Authored by Jeff Clark via GoldSilver.com,

It was a pretty simple inquiry on my part: Mike Maloney predicts the stock market is facing the mother of all crashes - if he’s right, then how long before the average stock investor would get back to even?

I wanted to know not only for myself, but because I have a daughter just starting in her career. I also have a wife with a 401k and over a decade to retirement. I have a son in college. I handle my retired parents’ money. And I have other family and friends who follow traditional brokerage advice and have 60% of their portfolios in stocks (or more in some cases).

So, if the stock market crashes, how long does history say it’ll take for their stock holdings to return to pre-crash levels… months? Years? Or—gulp—decades?

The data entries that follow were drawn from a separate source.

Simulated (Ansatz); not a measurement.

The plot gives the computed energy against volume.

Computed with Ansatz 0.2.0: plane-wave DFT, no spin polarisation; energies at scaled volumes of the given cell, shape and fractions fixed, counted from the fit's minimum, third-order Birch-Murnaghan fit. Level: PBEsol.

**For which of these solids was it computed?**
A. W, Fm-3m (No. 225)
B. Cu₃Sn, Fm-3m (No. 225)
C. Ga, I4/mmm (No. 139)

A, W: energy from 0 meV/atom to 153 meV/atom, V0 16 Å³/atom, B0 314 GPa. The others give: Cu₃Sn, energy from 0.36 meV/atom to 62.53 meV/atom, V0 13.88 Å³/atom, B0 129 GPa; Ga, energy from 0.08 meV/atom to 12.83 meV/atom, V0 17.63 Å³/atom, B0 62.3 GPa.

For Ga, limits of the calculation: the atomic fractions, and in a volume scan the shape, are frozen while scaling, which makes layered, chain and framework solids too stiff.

It’s an important question, because the answer will tell you how to invest depending on your timeframe. And if the answer ends up being “a long time”, well, you might consider sidestepping the stock market altogether if you, too, are nervous about its frothy nature.

At this point the average stock broker will pull out a looong term chart of the S&P and show that over time—despite numerous crashes and corrections and bear markets—the stock market ultimately marches higher. History does show this to be true on a nominal basis, further bolstered by the investor who is dollar cost averaging and reinvesting dividends (though these charts always exclude commissions and fees).

But when I saw one of those charts from my broker many years ago, I did notice one thing: over the past 100 years or so, there were a handful of crashes that not only looked like the Grand Canyon, they took a long time to recover. “What if that happened to my portfolio?” was the question I immediately muttered to myself.

Years later, after recalling my Dad’s grumbling about inflation in the late 1970s, I had a second question: if the Dow did end up taking a protracted time to get back to even, wouldn’t inflation erode my real rate of return? If it took a portfolio-killing ten years, for example, I might have earned back that $20,000 I lost, but now the car I’d planned to buy with that money cost not $20,000 but $30,000. Or $40,000. Show me all the long-term charts you want but I still can’t afford to buy that car.

So here was my inquiry: in the biggest market crashes, how long has it historically taken the S&P to return not to its pre-crash price, but to the inflation-adjusted level? By asking this question, I felt like I’d be better equipped to not just handle a major downturn but decide if I should be in the market at all.

Here’s what I discovered. In the four biggest stock market crashes since 1900, the inflation-adjusted recovery periods were all measured in decades.

Inflation rates obviously varied during each period, but even low inflation adds up over time. So even when the nominal price of the S&P climbed back to the prior peak, it had taken so long that that amount of money would no longer buy as much. Your brokerage statement might show a gain, but in real terms you’d still be underwater. It’s a sobering realization, one that dawns on most people only when they go to actually spend the money.

Here’s the breakdown of each recovery period:

  • Beginning in 1906, it took the S&P 500 index 20 years to get back to its inflation-adjusted, pre-crash level. No wonder; the total amount of inflation during that time period was 74.0%.
  • Deflation was the name of the game in 1929, of course, with inflation readings registering as low as -10.3% during the Great Depression. But the S&P had fallen so far that inflation returned before it could recover… inflation totaled 48.7% during the 26-year time span, resulting in the S&P not reaching breakeven until 1955.
  • From 1973 to 1987, inflation totaled a whopping 104.0%. High inflation rates combined with the depth of the crash made stocks “dead money” during that 14-year span.
  • And those “low” inflation readings we’ve had since the new millennium? It totaled 35.2% over the first decade and a half, and led to the S&P taking 14.5 years to regain its full purchasing power. This silent erosion kept unsuspecting investors in the red, on a real basis, until 2015.
  • It’s worth pointing out that the Nasdaq still has not recovered from the bursting of the internet bubble. It lost 78% of its value in the crash, and adjusted for inflation is still down 17.6% (as of 6-30-17) from its March 2000 peak! In other words, almost two decades later, tech stocks are not back to the same level of purchasing power, despite the index being higher on a nominal price.

Clearly, the biggest stock market crashes in history have been big enough that inflation played a key role in their recovery.

So, if you think the stock market is at risk of a crash—and there are plenty of signs pointing to that being the case—then you may want to consider stepping aside for a time being, and look to start buying again after the crash.

Perhaps a more effective solution is to buy the one asset that is not just inversely correlated with stocks (meaning it tends to rise when stocks fall), but is also one of history’s best inflation hedges, even in hyperinflation.

If the stock market crashes and inflation kicks in, this asset just might be one of the few offensive weapons left in your portfolio. History says now is a good time to put that hedge in place.